Friday, April 21, 2006

The Clean Web Site

The old saying that cleanliness is next to godliness should be applied to many web sites today. There are tons of sites on the Internet that can't decide if they are promoting their company or trying to attract gamblers from Las Vegas with the banners, animation, blinking and flashing ads, scrolling text and other distracting elements. These sites look like a bill board on the Vegas strip! Unfortunately these companies are trashing their web site with elements that probably have very little to do with the stated purpose of their site (see post below) and as a result all the junk on their site is just a distraction to visitors.

Research has proven over and over again that adding the newest and most "glittery" technology and animation you can find won't increase your conversions of prospects to customers. It may look cool and cost you a bunch of cash as your webmaster tells you how complex it was to create so he/she can keep their job, but at the end of the day it probably won't have any marginal effect on your bottom line.

Web sites should be kept lean and mean, which means minimal outside elements that aren't directly tied to the key purpose of your site. Create logical and intuitive navigation, plenty of white space, clean tasteful graphics that DON'T blink and flash to get attention. If they are designed well they will create a positive image without all the animation. However the most important element on the site is always and will always be the copy (text). People visit a site to learn things and the copy on the site needs to get their attention, be easy to read, and most important get them to take some type of action. Flashing graphics and spinning logos aren't going to do that, but powerful and well written copy will. Creating a site with these elements will always be more effective than the site that has too much junk on them and contains poorly written copy.

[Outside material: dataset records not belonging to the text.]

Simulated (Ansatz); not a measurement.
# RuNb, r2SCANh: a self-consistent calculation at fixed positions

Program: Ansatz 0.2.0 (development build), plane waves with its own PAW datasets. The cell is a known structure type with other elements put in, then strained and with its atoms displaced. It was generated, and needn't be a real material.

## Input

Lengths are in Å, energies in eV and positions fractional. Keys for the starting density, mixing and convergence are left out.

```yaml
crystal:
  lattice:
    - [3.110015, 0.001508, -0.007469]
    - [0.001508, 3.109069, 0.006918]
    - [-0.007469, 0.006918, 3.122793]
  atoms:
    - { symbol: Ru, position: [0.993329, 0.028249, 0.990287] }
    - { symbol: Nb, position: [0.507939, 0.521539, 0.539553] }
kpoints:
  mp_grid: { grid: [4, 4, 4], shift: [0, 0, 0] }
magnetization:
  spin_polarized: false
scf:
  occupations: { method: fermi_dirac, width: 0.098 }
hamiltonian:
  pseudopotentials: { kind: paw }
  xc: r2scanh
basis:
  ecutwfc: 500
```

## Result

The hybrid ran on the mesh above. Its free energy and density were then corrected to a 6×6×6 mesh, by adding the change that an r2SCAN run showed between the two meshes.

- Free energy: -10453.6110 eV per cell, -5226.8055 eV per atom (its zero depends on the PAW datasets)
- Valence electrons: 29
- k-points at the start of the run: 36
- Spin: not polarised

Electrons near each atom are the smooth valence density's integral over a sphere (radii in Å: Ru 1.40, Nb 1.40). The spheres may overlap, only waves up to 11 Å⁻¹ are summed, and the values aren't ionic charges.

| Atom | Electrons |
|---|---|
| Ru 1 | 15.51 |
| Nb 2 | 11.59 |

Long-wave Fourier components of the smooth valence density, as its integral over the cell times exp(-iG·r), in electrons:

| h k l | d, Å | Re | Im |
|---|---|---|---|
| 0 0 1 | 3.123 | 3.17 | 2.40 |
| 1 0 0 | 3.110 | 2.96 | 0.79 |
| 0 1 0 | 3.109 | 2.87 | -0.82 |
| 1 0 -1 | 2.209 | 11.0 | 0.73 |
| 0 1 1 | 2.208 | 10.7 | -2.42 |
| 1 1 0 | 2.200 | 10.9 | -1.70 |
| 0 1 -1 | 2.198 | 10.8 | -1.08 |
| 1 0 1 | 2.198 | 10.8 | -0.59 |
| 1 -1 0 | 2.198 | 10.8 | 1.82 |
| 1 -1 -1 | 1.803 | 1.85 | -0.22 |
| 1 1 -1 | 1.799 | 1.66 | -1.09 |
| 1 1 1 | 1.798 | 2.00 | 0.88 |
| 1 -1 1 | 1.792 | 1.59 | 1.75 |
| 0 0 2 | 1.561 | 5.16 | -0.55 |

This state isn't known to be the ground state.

In Ayn Rand's famous book The Fountainhead the main character is an architect named Howard Roark. He is practicing his trade at a time when creating ornate buildings was the standard practice. The architects that are his competition believe all buildings need to have ornate carvings, pillars, and other dramatic designs more like a Greek temple than a modern office building. Roark stands alone among the men of his day that believe buildings should be clean and modern without all the excess of classical design. His ideas are attacked, but in the end we see today they are the standard rather than the exception. I know some of my ideas of minimal sites are also not shared by others in the industry. How could they be with all that cool Flash that let's you create the "classical" look to the site, but there are some, and the number is growing, that know the future of the web is well designed, clean, minimal sites with sharp copy.

If your site is one of those that looks like it belongs in Vegas then bust out the Mister Clean and get to work making a site that has a stated purpose and is minimally designed for that purpose with sharp and effective copy. Your business will thank you for it and so will your customers!